The IFA’s President, Joe Healy, is just one of a number of farm leaders who have met to discuss Brexit priorities in Co. Down today.
It is hoped that the meeting, which is being hosted by the Ulster Farmers’ Union (UFU), will allow farm leaders from Ireland and the UK to discuss the implications of Brexit and to co-ordinate the approach of farm leaders to the negotiations.
The President of the UFU Barclay Bell, the National Farmers’ Union (NFU) President Meurig Raymond, the NFU Scotland President Andrew McCornick and the NFU Wales President Stephen James were all expected to take part.
During the meeting, the IFA President is expected to set out the priorities for farming and food in the association’s policy paper on Brexit.
There is a strong awareness of the importance of the British market for our food exports, but the level of trade and co-operation between North and South is also significant.
“The shared land border and geographical closeness has led to the development of a highly-integrated agri-food sector, with large volumes in both finished products and products requiring further processing,” Healy said.
“There is a strong view among all farm leaders of the importance of placing our issues at the top of the agenda.
“We will be working closely as the Brexit negotiations evolve to insist that our political leaders have farming and food at the heart of the discussions,” Healy said.
The IFA wants to maintain the closest possible trading relationship between the UK and EU, he added.
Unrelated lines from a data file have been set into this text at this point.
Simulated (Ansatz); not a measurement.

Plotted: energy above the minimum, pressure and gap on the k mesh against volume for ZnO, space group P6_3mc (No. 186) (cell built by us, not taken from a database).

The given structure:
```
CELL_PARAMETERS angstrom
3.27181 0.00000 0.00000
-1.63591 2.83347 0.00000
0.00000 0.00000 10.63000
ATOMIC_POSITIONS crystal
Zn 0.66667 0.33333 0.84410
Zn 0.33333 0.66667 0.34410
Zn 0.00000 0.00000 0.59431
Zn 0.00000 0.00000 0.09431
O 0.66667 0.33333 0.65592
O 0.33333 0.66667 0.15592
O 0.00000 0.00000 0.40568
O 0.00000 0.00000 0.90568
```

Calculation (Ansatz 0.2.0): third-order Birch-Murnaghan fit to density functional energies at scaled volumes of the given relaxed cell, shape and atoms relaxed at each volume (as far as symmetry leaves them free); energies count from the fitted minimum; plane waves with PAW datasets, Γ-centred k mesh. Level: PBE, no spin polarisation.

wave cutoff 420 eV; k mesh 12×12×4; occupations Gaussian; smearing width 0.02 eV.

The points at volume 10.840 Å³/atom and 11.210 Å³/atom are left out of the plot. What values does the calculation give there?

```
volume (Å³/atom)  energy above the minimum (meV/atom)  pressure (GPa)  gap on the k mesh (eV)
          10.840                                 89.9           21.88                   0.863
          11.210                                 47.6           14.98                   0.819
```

The value of the UK markets needs to be preserved, as well as a strong CAP budget following the UK’s departure, Healy said.
The disruption to trade between the Republic of Ireland and Northern Ireland, as well as between Ireland and Britain, would be minimised by the UK remaining within the Customs Union, he said.
However, if the UK exits the Customs Union, there must be a Comprehensive Free-Trade Agreement between the EU and UK, he added.